I am trying to allocate 2 A40 nodes, and each node is with 2 tasks. The job id is 14976637, and here is the command I am using.
sbatch \
--account=xxxxx \
--partition=gpu \
--gres=gpu:a40:2 \
--nodes=2 \
--ntasks-per-node=2 \
--cpus-per-task=8 \
--mem-per-cpu=2GB \
--time=12:00:00 \
xxxx.job arg1 arg2
It shows that the job is pending all the time, even with Priority.
Then I check the gpu status with gpuinfo
, and there are 11 A40s available.
I am wondering why I cannot allocate 4 A40 GPUs when 11 A40 GPUs are available. Thanks a lot.
After some experiments, I found one solution to the above strange problem.
In the above situation, although I cannot allocate 4 GPUs (2 nodes, 2 GPUs per node), I can still allocate 4 GPUs (4 nodes, 1 GPU per node) in most of the time.
Since my experiments do not require a huge amount of inter-node communication, so 1 GPU per node works for me.
Things are getting more weird now.
Here we have 21 A40s available, and I am asking for 4 A40s (4 nodes, 1 A40 per node). Even though I have the Priority, I still cannot get allocated.
I cannot appreciate it more if someone could solve this problem.
I am still facing the problem of pending for a long time when A100s are available.
I am wondering how I can get the following information for each node:
- Remaining number of CPU cores for each node
- Remaining memory for each node
- Remaining number of GPUs for each node
After I get that information, I can then adjust my request on CPU cores, memory, and GPU for my job.
I am wondering whether there are some bugs in the scheduling system.

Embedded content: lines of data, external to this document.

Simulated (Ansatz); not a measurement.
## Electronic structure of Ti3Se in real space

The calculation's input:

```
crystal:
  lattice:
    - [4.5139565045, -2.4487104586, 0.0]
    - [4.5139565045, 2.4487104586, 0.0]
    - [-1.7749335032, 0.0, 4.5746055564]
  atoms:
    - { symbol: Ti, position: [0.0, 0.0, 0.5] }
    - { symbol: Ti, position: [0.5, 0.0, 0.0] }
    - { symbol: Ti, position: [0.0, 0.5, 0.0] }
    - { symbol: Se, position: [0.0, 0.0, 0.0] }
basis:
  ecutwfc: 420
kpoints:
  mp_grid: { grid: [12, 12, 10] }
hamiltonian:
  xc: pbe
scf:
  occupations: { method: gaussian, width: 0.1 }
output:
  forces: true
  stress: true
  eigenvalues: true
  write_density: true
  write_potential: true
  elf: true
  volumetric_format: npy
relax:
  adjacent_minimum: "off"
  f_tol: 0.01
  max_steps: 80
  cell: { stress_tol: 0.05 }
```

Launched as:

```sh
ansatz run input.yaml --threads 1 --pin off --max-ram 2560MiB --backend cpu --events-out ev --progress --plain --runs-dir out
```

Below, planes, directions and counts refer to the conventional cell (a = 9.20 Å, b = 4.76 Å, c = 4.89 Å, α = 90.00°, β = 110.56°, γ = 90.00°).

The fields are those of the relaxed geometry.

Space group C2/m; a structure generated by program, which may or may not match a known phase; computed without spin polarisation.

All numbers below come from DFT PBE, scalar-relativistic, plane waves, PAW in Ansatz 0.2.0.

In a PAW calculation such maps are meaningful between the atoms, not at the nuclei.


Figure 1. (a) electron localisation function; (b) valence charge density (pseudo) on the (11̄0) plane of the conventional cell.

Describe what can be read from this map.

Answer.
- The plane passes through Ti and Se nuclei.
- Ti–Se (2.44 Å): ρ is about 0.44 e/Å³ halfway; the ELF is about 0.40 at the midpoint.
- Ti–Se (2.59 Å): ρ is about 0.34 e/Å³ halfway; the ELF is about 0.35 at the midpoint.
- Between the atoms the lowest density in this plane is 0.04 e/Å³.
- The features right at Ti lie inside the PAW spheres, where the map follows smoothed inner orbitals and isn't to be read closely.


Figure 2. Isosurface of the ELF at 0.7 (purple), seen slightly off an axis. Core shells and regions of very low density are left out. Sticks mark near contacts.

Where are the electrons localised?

There are 32 V100s available. And I am only trying to allocate 4 V100s. Even though I have priority tag of my job, I still have to wait for hours.
Dear Zhangyu,
Were you ever able to find the issue here? I am also trying to understand how CARC allocation works and why it takes so long for allocation even though the GPU is available. If you have any tips, please share.